Starting out as a BBC trainee

Beginning as a trainee in an organisation as big as the BBC can be daunting, so take some advice from former business trainee Steve Lipscombe and make the transition as smooth as possible. Steve was speaking at the induction day for the 2013 intake of technology trainees and apprentices.

Have confidence

First off, you’re going to meet a lot of people who really know their stuff. You may find this daunting at first, but remember that you have been through a rigorous selection process to get on the scheme you’re on. That’s quite an achievement in itself. The BBC needs people with ideas who are not afraid to put them forward.

You’ll also get lost. The BBC is huge and getting lost is a normal part of starting out, so don’t be afraid to ask people where rooms are.

Be aware that there are lots of acronyms about. Large organisations like the BBC all use them internally to make communication faster. Don’t be afraid to ask what they mean.

Make friends

Make friends with your fellow trainees. They’re the only people who really understand what you’re going through. I’m still in contact with everyone in my cohort, despite the fact that we’ve now moved into our different departments and specialisms.

When it comes to people outside your friendship group, networking is important. You never know when that relationship will come in useful. I recently worked on an archive project with a department that had no experience of that area, so called someone I had worked with previously for advice.  I estimate that half an hour of that person’s time probably saved a month of work for my new department learning everything from scratch.

Take it easy

Realise it’s going to be quite tiring. It’s a new job, a new role, new ways of doing things, new language, new everything. Everyone remembers their first day at the BBC and it’s normal to feel overwhelmed. Getting to know new people and learning new things takes time, so pace yourself. Ultimately, it’s a marathon, not a sprint.

Make the most of it

Time flies, so make the most of the opportunity. You’ll be on various different placements; always take the chance to ask people when you don’t know what is going on. It’s a lot easier to ask questions as a trainee, because everyone knows you’re there to learn. That can feel harder when you have a proper job.

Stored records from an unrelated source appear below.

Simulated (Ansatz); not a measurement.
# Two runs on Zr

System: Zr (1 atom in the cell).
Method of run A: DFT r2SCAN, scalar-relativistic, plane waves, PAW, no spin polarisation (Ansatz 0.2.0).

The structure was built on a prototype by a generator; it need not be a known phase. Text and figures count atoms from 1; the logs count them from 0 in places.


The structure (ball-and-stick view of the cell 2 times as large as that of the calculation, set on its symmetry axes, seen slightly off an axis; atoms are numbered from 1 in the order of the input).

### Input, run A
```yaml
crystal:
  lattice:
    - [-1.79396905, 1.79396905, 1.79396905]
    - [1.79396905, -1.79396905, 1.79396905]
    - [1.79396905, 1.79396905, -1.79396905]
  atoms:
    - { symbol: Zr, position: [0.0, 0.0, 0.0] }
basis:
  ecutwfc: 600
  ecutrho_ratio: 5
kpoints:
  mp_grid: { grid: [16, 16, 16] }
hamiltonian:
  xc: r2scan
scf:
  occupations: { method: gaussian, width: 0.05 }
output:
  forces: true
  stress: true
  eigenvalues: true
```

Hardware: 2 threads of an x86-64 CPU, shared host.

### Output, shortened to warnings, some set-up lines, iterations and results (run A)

Remind yourself that you’re in a special position. You’re sitting with experts and can pick their brains on whatever takes your interest. You can question what they do and the way they work. Many people will start at the BBC as staff and may not get the range of experience you’re being given.

Have fun

The BBC is a big place and it’s a fun place.  There are a lot of opportunities to get involved. Make the most of them.

Do speak up if part of the scheme is not working for you. On one of my early placements I felt I wasn’t learning enough and they tweaked it for me. It’s in the BBC’s interest for you to get as much out of the trainee scheme as possible. After all, it won’t be long before you’re doing these jobs for real.